Hello Mary Lou: Prom Night II is a thoroughly slantwise sequel. Rather than honoring its predecessor, it merrily runs amok with it. Insofar, that is, as it is interested in the first Prom Night at all. That 1980 film was a first-generation slasher film, released when the genre was not so much figuring itself out as already dying a premature death in the womb. Creatively speaking, at least. Slasher films would continue to thrive in the box office for several years, but the genre was commercially on the way out by 1987, when this sequel was released. While many slasher films were still being released every year, horror cinema was on its way to the grave for the first half of the 1990s, before a revival closer to the turn of the century. Prom Night II treats the slasher era’s wilderness years as a real wilderness, living out a creative hunger to survive just by attempting anything at all. It is liberated, after a fashion, by the genre’s  own demise, as though the relief of recognizing its own poor box office prospects allowed it to explore its own inner urges without apprehension.
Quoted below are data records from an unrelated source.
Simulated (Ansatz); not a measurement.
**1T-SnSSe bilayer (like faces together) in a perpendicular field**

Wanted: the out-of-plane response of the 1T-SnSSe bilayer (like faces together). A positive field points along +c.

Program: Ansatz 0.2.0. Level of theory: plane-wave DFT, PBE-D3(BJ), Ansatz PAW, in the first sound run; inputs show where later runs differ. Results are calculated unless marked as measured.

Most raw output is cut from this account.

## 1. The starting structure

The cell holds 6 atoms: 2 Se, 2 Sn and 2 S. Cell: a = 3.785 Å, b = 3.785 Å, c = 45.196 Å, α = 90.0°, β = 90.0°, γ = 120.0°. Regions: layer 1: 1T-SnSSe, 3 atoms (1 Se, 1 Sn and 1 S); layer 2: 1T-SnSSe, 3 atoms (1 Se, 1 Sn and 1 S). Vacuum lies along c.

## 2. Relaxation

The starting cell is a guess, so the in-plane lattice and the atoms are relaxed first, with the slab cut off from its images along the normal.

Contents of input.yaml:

Which isn’t to say that the film doesn’t have its finger on the pulse. Hello Mary Lou joins John Carpenter’s 1983 killer car picture Christine in excoriating its decade’s obsession with the 1950s, manifesting the Reagan era’s fetishistic fixation on its forebears as a literal possession by a dormant specter. That said, the film’s visual and sonic cues are hardly limited to, or even primarily defined by, ‘50s cues. If this film has a closer aesthetic analogue, it’s Kenneth Anger’s gleefully perverse explosions of mid-century teenage iconography. Although shorn of Anger’s wry recognition of mid-century American fascism, Hello Mary Lou similarly recognizes the paradox of turning to one’s ancestors for a portrait of youth and rebellion. And it similarly plays critique with a frisky grin rather than a moral scold.